This simple fact has many implications for how to effectively achieve peace and security. Finding ways to address them requires knowledge, political will and teamwork. The Security Council stands ready to strengthen its cooperation with other relevant actors to promote and facilitate gender mainstreaming into efforts for conflict prevention, resolution and post-conflict rehabilitation. I therefore welcome the invitation to participate in the UN observance of the International Women's Day in my capacity as President of the Security Council.
The Security Council has increasingly recognized the connection between gender equality and peace. The work of Ms. Angela King and her colleagues in the Secretariat - and I must also mention Ms. Noeleen Heyzer and her team at UNIFEM has been invaluable in this respect. The engagement and inputs from nongoverrunental organizations have also contributed substantially to this positive development.
The landmark Security Council resolution 1325 of October 2000 laid the basis for increased efforts towards ensuring the full and equal participation of women at all levels of decision-making and in the implementation of peace processes, including conflict prevention and post-conflict reconstruction. The most recent Presidential Statement on the issue from October last year also welcomed the Secretary-General's proposal to strengthen the Department of Peacekeeping Operations by appointing gender advisers at a senior level. Resolution 1325 can make a difference. But only if we translate its recommendations into concrete action.

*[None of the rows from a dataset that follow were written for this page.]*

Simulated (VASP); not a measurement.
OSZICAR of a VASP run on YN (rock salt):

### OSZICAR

Progress has been made. A UN Inter Agency Task Force on Women, Peace and Security has been established and a system wide implementation plan developed. The Department on Peacekeeping Operation's work on gender mainstreaming is yielding results. Several recent peacekeeping operations include a gender component. Peacekeeping personnel are trained in gender sensitivity. Attention is being paid to the need for more women as military observers and civil police. In a few months, the comprehensive studies now underway on the impact of armed conflict on women and girls, the role of women in peace-building, and the gender dimensions of peace processes and conflict resolution will be presented. This will provide the Council with an opportunity to make further progress in incorporating the role and needs of women into its activities.
While progress has been made, much remains to be done. I can think of no better example of the magnitude and urgency of the challenges ahead than the situation for women in Afghanistan.
Afghan women have high hopes and expectations for the future and represent a tremendous resource for Afghanistan. The participation of Afghan women in the Bonn negotiations, the Afghanistan Interim Administration and the recovery and reconstruction activities in Afghanistan is an inspiring example, and serves to underline the need to strengthen representation and participation of women in decision making for peace and security.
The Security Council has expressed its strong support for the Afghan people and for the establishment of a transitional administration that will lead to the formation of a broad-based, multi-ethnic Government fully representative of the whole Afghan people. It should respect human rights regardless of gender, ethnicity or religion. The Council has underlined the clear need for the participation of Afghan women in all these efforts. It has been suggested that the UN could play a leading role by appointing women in higher categories among its staff in Afghanistan. The Council is also committed to providing security in Afghanistan in addition to supporting the political process. The Council's authorization of the establishment of an International Security Assistance Force in Afghanistan was a vital step in this process.
Another example of the often precarious situation for women and girls is the recent shocking reports of sexual violence and the exploitation of refugee children in West Africa. I trust the appropriate UN institutions, in particular the UNHCR, is pursuing this matter with the required urgency. Avoiding such abhorrent breaches of the rights of women and girls requires that the needs of civilians be mainstreamed into our day-to-day activities. The Security Council is currently engaged in developing an aidememoire on issues pertaining to the protection of civilians in armed conflict. A separate section on the effects of armed conflict on women is being included in this document. It is also significant that this afternoon, for the first time, the UN Special Rapporteur on Violence Against Women, Ms. Radhika Coomaraswamy, will address an Arria meeting of the Security Council.
The Security Council will continue to address the needs and participation of women in its efforts to support peace and security in Afghanistan and in other conflicts on the Council's agenda.
Let me add a few words in my national capacity. Norway is currently chairing the Afghanistan Support Group. The ASG is an informal group of donor countries, which was established in 1979 to contribute to reconciliation, social and economic development, and sustainable peace and progress in Afghanistan.
One of the ASG's priorities is to ensure peace and respect for human rights. This includes making substantial advances in women's rights and is based on the Bonn agreement. It is very important, however, that the ownership of the process must rest with the Afghan people. A safe environment for all Afghans, free from violence, discrimination and abuse, is a precondition for a viable and sustainable recovery and reconstruction process. The ASG strives to promote the best possible coordination of donor approaches and policies so as to maximize the impact of aid. In this connection the situation of women and girls in Afghanistan needs particular attention.
Finally, I would like to inform you that an Expert Seminar on "Improving the Security of Refugee and Displaced Women" was held in Oslo in January this year. You will find a summary of the findings and recommendations from the seminar at the back of the room.